Prague, 4 March 2004 (RFE/RL) -- U.S. officials say they are increasingly convinced that the man responsible for the Ashura attacks in Baghdad and Karbala is Jordanian extremist Abu Mus'ab al-Zarqawi.
General John Abizaid, the head of the U.S. Central Command and the top commander for Iraq, said yesterday in Washington that "we have intelligence" linking al-Zarqawi to the 2 March attacks. The death toll from the attacks remains unclear, with figures ranging from 117 to 271.
"We have intelligence that ties Zarqawi to this attack. We also have intelligence that shows that there is some linkage between Zarqawi and the former regime elements, specifically the Iraqi intelligence service, and we are concerned to see a terrorist group come into close coordination with former Iraqi intelligence-service people," Abizaid said.
Abizaid did not detail the evidence against al-Zarqawi. But other senior U.S. military figures in Iraq have said the bombings fit the pattern of 25 previous attacks that al-Zarqawi claims to have organized or helped carry out since the United States toppled Saddam Hussein in April.
U.S. military spokesman Brigadier General Mark Kimmitt, speaking in Baghdad yesterday, described the evidence against al-Zarqawi: "We certainly have solid evidence linking him to previous attacks in this country. The 25 attacks that he talks about, there is certainly a body of evidence that points to Zarqawi being the perpetrator of those crimes. As regards [3 March] in both Karbala and Baghdad, we are developing that body of evidence right now."
Al-Zarqawi made his claims of launching or helping to organize 25 previous attacks in a letter intercepted by U.S. forces in January. The letter, which Washington believes was written by al-Zarqawi, was addressed to Al-Qaeda leaders in Afghanistan and asked for their support in organizing further operations. U.S. officials say the letter spoke of directing attacks against Iraq's Shi'a community in an effort to provoke a sectarian conflict in the country that might help drive out the U.S.-led coalition.
Kimmitt has previously said the Ashura attacks -- which included the use of suicide bombers, hidden bombs, and mortars -- followed al-Zarqawi's pattern of favoring "spectacular" and "symbolic" actions that feature suicide bombers sacrificing themselves to attack the enemy.
Speaking to the press just hours after the bombings, Kimmitt said, "One of the chief suspects in this would be Zarqawi just [judging] by the methods that have been used in the past, just by the techniques that have been used in the past -- by the axiom of suicidal, spectacular, symbolic [attacks] -- all those would point to some sort of transnational organization, probably had some local assistance, but very, very indicative of the modus that we have seen in some of the other suicide attacks, as well."

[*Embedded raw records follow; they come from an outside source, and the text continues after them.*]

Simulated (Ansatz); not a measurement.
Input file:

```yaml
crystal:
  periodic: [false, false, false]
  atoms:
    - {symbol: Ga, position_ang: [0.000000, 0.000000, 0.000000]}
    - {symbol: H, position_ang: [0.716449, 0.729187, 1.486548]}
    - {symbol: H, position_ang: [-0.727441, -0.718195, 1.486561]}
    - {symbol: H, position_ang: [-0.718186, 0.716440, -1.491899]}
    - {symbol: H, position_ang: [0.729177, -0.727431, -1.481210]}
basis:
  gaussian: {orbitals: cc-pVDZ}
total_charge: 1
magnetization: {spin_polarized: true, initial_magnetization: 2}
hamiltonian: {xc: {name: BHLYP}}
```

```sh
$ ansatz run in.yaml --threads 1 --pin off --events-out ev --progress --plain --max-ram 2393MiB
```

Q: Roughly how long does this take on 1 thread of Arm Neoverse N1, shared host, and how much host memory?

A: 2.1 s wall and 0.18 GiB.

U.S. officials caution, however, that al-Zarqawi is far from being the only organizer of attacks aimed at coalition forces or Iraqi civilians. Suspected loyalists of the deposed Hussein regime are believed to have been behind numerous attacks on coalition targets across the country. In the north of Iraq, Kurdish Islamist extremists are suspected of twin suicide bombings against the coalition-allied Kurdish administration that killed more than 100 people in February.
Still, al-Zarqawi is considered particularly dangerous because he has emerged as the best-known figure promoting "jihadist" actions in the region -- that is, operations by militant Islamist groups engaged in a "holy struggle" against the West. Counterterrorism experts describe the 37-year-old Jordanian as a "thinker" and a "good organizer" who partly trained in Al-Qaeda camps in Afghanistan but who has developed his own network of operatives.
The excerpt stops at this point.